Limitations of Prior Work: Although local attention reduces computation in theory, practical GPU efficiency depends critically on the underlying kernel implementation. The conventional row-major token ordering causes tokens within a 2D local window to be non-contiguous in 1D, resulting in numerous partial blocks under block-sparse attention frameworks such as FlexAttention, which require additional masking overhead and limit effective sparse acceleration.
Key Challenge: Block-sparse kernels skip empty blocks to accelerate computation, yet row-major window attention yields a low empty-block ratio (~87.5%) and many partial blocks, constraining achievable speedups.
Key Insight: The Hilbert curve possesses strong locality-preserving properties—points that are spatially adjacent in 2D remain proximate along the 1D curve. Reordering tokens by the Hilbert traversal makes tokens within a local window contiguous in 1D, dramatically increasing the empty-block ratio and reducing partial blocks.
Core Idea: Hilbert reordering compacts 2D local attention patterns into the 1D sequence, yielding more empty blocks and enabling more efficient block-sparse kernel execution.
Method¶
Overall Architecture¶
Input image tokens are reordered according to the Hilbert curve traversal path; local windows or neighborhoods are then constructed on the resulting 1D sequence; FlexAttention's block-sparse kernel computes attention; the high empty-block ratio translates directly into wall-clock speedup. The Hilbert path is computed once at model initialization and cached for reuse.
Key Designs¶
-
Hilbert Window Attention (HWA):
- Function: Partitions the Hilbert-reordered 1D sequence into contiguous windows.

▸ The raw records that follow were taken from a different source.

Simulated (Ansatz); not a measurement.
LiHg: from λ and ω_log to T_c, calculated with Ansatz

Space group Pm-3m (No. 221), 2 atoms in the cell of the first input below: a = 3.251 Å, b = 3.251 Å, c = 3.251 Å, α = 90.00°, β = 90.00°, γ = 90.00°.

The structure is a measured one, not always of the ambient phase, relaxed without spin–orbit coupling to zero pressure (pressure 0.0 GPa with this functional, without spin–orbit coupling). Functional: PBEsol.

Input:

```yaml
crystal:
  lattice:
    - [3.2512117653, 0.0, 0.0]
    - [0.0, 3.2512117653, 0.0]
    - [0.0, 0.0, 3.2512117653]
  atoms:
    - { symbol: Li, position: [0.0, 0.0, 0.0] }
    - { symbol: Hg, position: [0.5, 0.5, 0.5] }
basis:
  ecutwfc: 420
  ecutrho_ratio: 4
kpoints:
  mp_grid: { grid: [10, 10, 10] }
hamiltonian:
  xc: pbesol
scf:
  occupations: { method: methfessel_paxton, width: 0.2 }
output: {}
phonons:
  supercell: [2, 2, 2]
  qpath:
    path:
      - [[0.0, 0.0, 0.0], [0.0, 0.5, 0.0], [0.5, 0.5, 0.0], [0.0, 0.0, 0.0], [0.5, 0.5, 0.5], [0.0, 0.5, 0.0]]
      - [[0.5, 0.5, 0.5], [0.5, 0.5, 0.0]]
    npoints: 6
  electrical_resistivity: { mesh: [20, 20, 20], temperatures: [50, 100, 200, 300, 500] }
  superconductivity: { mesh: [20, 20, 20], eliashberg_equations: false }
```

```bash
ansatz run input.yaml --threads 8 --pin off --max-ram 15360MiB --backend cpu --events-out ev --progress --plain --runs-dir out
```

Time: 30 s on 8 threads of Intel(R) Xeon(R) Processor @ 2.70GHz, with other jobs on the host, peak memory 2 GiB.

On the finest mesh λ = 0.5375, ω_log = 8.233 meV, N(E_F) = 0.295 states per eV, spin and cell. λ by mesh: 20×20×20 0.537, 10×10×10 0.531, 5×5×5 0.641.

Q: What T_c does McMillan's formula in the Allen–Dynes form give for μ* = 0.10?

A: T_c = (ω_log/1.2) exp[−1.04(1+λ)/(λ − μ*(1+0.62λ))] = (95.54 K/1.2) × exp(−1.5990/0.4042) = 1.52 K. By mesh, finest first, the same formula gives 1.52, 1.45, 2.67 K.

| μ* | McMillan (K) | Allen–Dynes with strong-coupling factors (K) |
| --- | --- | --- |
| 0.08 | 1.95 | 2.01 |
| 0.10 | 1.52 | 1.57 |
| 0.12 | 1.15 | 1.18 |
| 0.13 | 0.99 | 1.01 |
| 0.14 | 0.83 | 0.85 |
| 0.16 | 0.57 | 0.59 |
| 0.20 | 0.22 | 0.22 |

- Mechanism: A 2×2 window under row-major ordering touches tokens (1, 2, 5, 6), producing four partial blocks; the same window under Hilbert ordering touches tokens (1, 2, 3, 4), yielding two full blocks and two empty blocks. The empty-block ratio rises from 0% to 50%.
- Design Motivation: Contiguous windows generate more empty blocks, allowing FlexAttention to skip more computation.
-
Hilbert Sliding/Neighborhood Attention (HSA/HNA):
- Function: Applies sliding-window or neighborhood attention on the Hilbert-reordered sequence.
- Mechanism: The locality-preserving property of the Hilbert curve ensures that 1D neighbors \(\approx\) 2D spatial neighbors, making 2D neighborhood attention equivalent to 1D neighborhood attention.
- Design Motivation: This formulation avoids the \(N^2\) intermediate storage overhead associated with 2D neighborhood attention.
-
Hilbert Window Transformer (HWT):
- Function: Replaces the window self-attention (WSA) in Swin Transformer with HWA.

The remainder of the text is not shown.